Jan. 3 (Bloomberg) — Of course, 2013 will be fine, because the 1950s sure were. That's the premise for the coming year, especially in regard to the agreement in Washington to raise U.S. tax rates on the well-off.
In the 1950s, after all, tax rates were far higher than what the House and Senate have agreed on, a top rate in the high 30 percent range. Back then, they were even higher than what President Barack Obama might have proposed, if left to his own counsel. Republicans in that era went along with the idea that high rates took something away from the rich and thereby stabilized society.
Republican President Dwight Eisenhower's idea of a significant marginal rate cut was to push the top rate down to 91 percent from 92 percent. Corporate taxes hit 50 percent. Jobs proliferated, wages rose, and the economy prospered. Lately, several documentaries have tried to capture the period, including "Something Ventured," about how the technology boom got its start.

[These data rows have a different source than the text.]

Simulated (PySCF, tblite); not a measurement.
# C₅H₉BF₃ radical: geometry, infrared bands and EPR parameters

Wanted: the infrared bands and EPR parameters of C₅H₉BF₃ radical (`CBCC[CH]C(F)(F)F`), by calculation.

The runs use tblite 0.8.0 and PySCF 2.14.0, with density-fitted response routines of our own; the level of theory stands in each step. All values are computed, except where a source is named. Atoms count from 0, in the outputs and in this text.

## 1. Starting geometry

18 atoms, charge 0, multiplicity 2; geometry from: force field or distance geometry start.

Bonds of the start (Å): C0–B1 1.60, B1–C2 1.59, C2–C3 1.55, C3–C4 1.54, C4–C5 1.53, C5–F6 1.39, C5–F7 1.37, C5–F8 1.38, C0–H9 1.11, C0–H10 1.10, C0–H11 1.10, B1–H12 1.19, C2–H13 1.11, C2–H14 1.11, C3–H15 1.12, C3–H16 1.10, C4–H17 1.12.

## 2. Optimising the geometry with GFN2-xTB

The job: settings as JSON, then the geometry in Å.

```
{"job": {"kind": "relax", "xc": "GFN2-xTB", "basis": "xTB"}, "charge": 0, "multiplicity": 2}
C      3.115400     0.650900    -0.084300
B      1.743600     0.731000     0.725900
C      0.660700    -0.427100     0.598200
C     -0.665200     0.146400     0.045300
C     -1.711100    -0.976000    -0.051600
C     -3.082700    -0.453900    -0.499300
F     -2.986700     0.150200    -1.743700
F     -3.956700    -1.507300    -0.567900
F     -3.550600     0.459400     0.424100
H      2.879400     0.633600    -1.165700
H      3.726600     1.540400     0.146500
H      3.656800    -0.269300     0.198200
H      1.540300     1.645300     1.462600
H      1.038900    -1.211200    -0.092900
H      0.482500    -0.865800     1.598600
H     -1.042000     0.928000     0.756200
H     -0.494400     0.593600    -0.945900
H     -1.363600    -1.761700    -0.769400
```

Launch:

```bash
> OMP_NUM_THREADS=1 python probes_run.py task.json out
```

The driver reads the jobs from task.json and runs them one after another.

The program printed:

The implications of this 1950s narrative are clear. High tax rates and the redistribution they might yield can stabilize us now, giving the economy "good directional stability," to use an industry phrase for a 1950s car, the Nash Metropolitan. High rates can accelerate growth.
Even the staunchest fan of low taxes draws comfort from the 1950s storyline. The official tax rates to which the U.S. now reverts, such as the top income rate of 39.6 percent, still look so much lower than 1950s ones. So maybe the U.S. can thrive and innovate.
Effective Rates
Unfortunately, the tax situation wasn't what it seemed. The illusion commences with that famous 1950s top rate of 91 percent. Official rates matter, but so do effective rates, the percent of income that people actually pay in tax. The Internal Revenue Service reckoned that the effective rate of tax in 1954 for top earners was actually 70 percent.
Or lower. Marc Linder, a law professor at the University of Iowa, has shown that a more comprehensive interpretation of income that includes capital gains suggests the real effective tax rate for millionaires was 49 percent in 1953. The effective rate dropped throughout the decade, reaching 31 percent by 1960. That 31 percent is just slightly higher than the 29 percent level a Congressional Budget Office report figures the average effective tax for the top quintile will be in 2014. And that number for 2014 doesn't include taxes in Obama's health-care law.
A second fantasy about the 1950s is that government soaked the rich. Joseph Thorndike and Martin Sullivan in Tax Notes magazine took a look at the tax distribution of the decade. They found that those earning more than $100,000 paid less than 5 percent of the taxes collected in the U.S., a far smaller share than the wealthiest shoulder today.
A third aspect of the 1950s, and one that differs from today, was that taxes then were headed downward — there was "directional stability." Everyone understood that taxes were dropping, at first, modestly or unofficially, through loopholes, then officially in the rate cuts of the early 1960s under Democratic Presidents John F. Kennedy and Lyndon Johnson.
Even Eisenhower pushed for a reduction in dividend taxes, though he succeeded only modestly. The prospect of lower taxes encouraged growth. Today, by contrast, whether they apply to dividends or income, taxes are set in the "up" direction. The only debate, as we saw this week, was by how much, and when.
A final reason that the 1950s were different from today was American primacy. In those years the U.S. might set its taxes, nominal or real, at whatever level it liked.
No Competition
The only competition it confronted, after all, was from Europe, still recovering from World War II, or the U.K., whose tax regime was even more confiscatory than our own. Now, however, the U.S. must compete. And this is where the U.S., with some of the world's highest corporate taxes, flunks.
The political dynamic of the 1950s is traced by Thorndike in a paper he wrote for New York University Law School and the Bush Institute, where I work. "The high tax rates of the 1950s represented a compromise of sorts," Thorndike writes, "between those who wanted to 'soak the rich' in the name of fairness and those who sought to 'float all boats' with a rising tide of economic growth. When we recall the era's sky high statutory rates, we are remembering only half the story."
The behind-the-scenes record of the 1950s portends both good and ill. The good is that the higher tax rates that are coming will last longer on paper than they do in reality. The bad news is that those rates will hold at first, with genuine costs to growth that both parties will be slow to acknowledge. In other words, "2013" may be another documentary, but not necessarily one we want to watch.
(Amity Shlaes, a Bloomberg View columnist, is the director of the Four Percent Growth Project at the Bush Institute. Her biography of Calvin Coolidge will be published in February. The opinions expressed are her own.)